Biden signs Mandela condolence book at embassy
Dec. 09, 2013
WASHINGTON (AP) — Vice President Joe Biden honored the memory of anti-apartheid leader Nelson Mandela Monday by making an inscription in a condolence book at the South African Embassy that said Americans will strive to live by his example.
Biden's visit came as President Barack Obama was traveling to Johannesburg to speak at Mandela's memorial service Tuesday. Biden plans to speak Wednesday at a Mandela memorial service at the National Cathedral in Washington.
Biden and wife Jill took a short motorcade ride across the street from their residence to the embassy on a cold, drizzly Monday morning. Stopping out front to look at the newly installed statue of Mandela, Biden called him "the most remarkable man I met in my whole career."
Biden recalled traveling to South Africa in 1977 to meet with anti-apartheid leaders, but he was unable to meet with Mandela because he was in the midst of a 27-year prison sentence. Biden said after Mandela was freed and became the first black South African president in 1994, Mandela came to visit Biden and thank him for his support.

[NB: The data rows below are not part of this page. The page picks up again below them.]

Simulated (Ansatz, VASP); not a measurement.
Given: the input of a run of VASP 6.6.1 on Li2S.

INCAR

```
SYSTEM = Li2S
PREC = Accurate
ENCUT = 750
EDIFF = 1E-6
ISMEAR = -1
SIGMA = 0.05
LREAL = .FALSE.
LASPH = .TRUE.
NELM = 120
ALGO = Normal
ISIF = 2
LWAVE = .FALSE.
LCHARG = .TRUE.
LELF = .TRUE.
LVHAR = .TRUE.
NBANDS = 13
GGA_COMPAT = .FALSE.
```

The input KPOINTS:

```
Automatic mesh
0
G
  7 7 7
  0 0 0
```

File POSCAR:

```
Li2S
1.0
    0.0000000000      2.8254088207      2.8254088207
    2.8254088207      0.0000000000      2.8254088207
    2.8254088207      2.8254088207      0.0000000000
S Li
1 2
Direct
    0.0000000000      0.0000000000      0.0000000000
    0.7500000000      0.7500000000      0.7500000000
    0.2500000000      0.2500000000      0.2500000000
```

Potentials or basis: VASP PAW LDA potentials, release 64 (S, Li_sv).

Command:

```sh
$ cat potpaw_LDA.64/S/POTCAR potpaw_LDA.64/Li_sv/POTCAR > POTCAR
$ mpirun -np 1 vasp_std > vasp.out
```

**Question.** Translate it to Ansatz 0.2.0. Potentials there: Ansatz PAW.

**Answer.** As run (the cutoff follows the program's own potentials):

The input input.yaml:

"We're not going to see the likes of this guy for a long, long, long time," Biden told reporters.
Biden sat at a small table flanked with two candles inside the embassy and wrote out condolences on behalf of the American people.
"Through his unflagging, unflinching commitment to human dignity and his willingness to forgive, he inspired us and challenged us all to do better," Biden wrote. "He once said that 'a good head and a good heart is a formidable combination.' Mandela's head and heart lifted a nation to freedom. We will continue to keep his spirit alive and strive to live by his example."